Salvation is our reintegration into direct communion with God. Our human nature within and without, every aspect of it, is brought into direct communion with God through the incarnation of the Godman.
Salvation also carries the idea of not only being saved but being safe, that is, liberation from the very sense of threat. It speaks of being rescued, which is to be taken out of the danger of destruction, and to be placed in security where we have safety in Christ. This is where we are, it is in whom we are, it is what we have. Jesus Christ is not simply the Saviour of the believer, He is Salvation.
“In Christ” a signature statement of the Apostle Paul is used 144 times to describe what He has done with us. We are certified as being with Him, in Him, through Him. We are conformed, that is to say, we are jointly formed. We have been brought into what God has eternally intended for us to be. We are exhibited as God’s intention in Christ. You are the child God has always wanted.
Salvation is beyond being saved from an adverse consequence. The mission of Christ is not the footnote of Adam’s fall. Jesus Christ is not God’s plan B, activated after His failure to establish a relationship with humanity in Adam. Nothing was planned in Adam in the first place. Christ is the Substance, and Adam is the shadow. If we are viewing Christ’s saving act simply in terms of Him coming to undo the fall or undo what Adam did, we are still not perceiving salvation with an accurate Christian frame of mind.
Salvation refers to not only what we are saved or rescued from, it speaks of that which we are appointed to. It refers to there being an “arche”, an origin, and a “telos”, a consummate end, for which we are brought into being. And once the “arche” which marks the beginning of a thing is brought to its “telos”, it is described as being saved. That which we have been appointed unto, what He saved us for, exceeds what He saved us from. We have been brought into a union of being with the Son of God.
One of the analogies of union is presented by Christ in John 15 which is the Upper Room discourse.
1I am the true vine, and my Father is the husbandman. 2 Every branch in me that beareth not fruit he taketh away: and every branch that beareth fruit, he purgeth it, that it may bring forth more fruit. 3 Now ye are clean through the word which I have spoken unto you. 4 Abide in me, and I in you. As the branch cannot bear fruit of itself, except it abide in the vine; no more can ye, except ye abide in me. 5 I am the vine, ye are the branches: He that abideth in me, and I in him, the same bringeth forth much fruit: for without me ye can do nothing.
John 15: 1 – 5
The “Husbandman” is the Vinedresser or the gardener, the one who cultivates. Christ being the True Vine is God’s cultivation of bringing us forth in the same quality of life identical to that of His Son. So we are being sustained by the ever-present love of the Father as the Cultivator.

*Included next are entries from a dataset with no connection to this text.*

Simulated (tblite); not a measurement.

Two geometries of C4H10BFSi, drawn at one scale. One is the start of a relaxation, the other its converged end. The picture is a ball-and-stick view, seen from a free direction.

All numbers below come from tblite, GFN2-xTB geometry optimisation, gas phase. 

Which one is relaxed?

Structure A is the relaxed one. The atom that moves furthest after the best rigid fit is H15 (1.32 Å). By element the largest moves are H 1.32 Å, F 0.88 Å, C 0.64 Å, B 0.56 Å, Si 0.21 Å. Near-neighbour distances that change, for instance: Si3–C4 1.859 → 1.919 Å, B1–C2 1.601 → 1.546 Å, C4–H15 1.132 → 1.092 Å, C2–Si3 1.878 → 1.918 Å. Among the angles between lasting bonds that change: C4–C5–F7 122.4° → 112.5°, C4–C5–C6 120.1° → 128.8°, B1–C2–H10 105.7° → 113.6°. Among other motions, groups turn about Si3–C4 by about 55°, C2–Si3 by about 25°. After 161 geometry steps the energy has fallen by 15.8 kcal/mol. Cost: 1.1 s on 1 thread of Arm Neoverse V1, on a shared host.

The branch bears and does not generate its fruits. Fruits bearing means there is an inherent innate nature that the branch participates in and then springs forth fruits as a result. To bear up is an agricultural term which means He works on the branch to enable it, to have a more vital draw of the sap that flows within the vine. We bear the fruit of Christ, and there are branches that do not bear the fruit, and these branches He prunes, He lifts them up to bear fruit, He purges it, which means He cleanses it until it does yield fruits(…)
As we acknowledge the union, the oneness, as we acknowledge that we bear the expression that springs forth from Christ, He says we will bear much fruit, and our joy will be made full.